I'm trying to solve this problem and I don't know how to start
Let $M$ be a connected time-oriented Lorentz manifold of dimension $n$. Let $$J^{+}(K)=\{q\in M: \text{there is a $p\in K$ with $p\leq q$}\}.$$ $p\leq q$ means that there exist a causal curve from $p$ to $q$. Suppose that for every $p\in M$, the sets $J^{+}(p)$ and $J^-(p)$ are closed. Prove that if $K$ is compact, then $J^{+}(K)$ is closed.
I tried to prove that a convergent sequence un $J^{+}(K)$ converge to a point in $J^+(K)$, but nothing...

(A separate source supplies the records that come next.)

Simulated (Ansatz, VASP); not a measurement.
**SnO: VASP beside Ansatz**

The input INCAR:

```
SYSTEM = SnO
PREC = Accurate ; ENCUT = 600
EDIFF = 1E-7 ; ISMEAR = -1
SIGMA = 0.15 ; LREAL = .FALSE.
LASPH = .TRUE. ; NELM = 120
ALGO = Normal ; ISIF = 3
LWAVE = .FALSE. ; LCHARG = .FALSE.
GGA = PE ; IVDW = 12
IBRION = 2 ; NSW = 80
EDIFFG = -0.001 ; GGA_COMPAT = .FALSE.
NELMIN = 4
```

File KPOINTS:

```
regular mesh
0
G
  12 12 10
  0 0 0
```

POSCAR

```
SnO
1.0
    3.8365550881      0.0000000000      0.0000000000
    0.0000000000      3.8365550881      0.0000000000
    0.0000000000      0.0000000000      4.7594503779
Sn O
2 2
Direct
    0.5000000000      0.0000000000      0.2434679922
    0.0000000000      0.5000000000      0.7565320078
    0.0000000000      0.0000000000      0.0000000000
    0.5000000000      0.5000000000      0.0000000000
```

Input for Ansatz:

My last comment was not very accurate.
Edit:
Actually my comment is not so useful ... I think that the argument goes in this way: Consider $q \in \overline{J^{+}(K)}$, so, for any $w \in I^{+}(q)$ we have that $I^{-}(w) \cap J^{+}(K) \neq \emptyset$. Therefore by taking a sequence $\{q_{n}\} \subset I^{+}(q)$ such that $q_{n+1} \ll q_{n}$ and $q_{n} \rightarrow q$. We can consider the following subset of $K$: $K \cap J^{-}(q_{n})$ which will not be empty and nested, so, $\cap_{n \in N}(K \cap J^{-}(q_{n})) \neq \emptyset$ and use a point $p$ of this set to show that $q \in J^{+}(p) \subset J^{+}(K)$. There are some hidden steps in here, but if you work it out it will be a good exercise.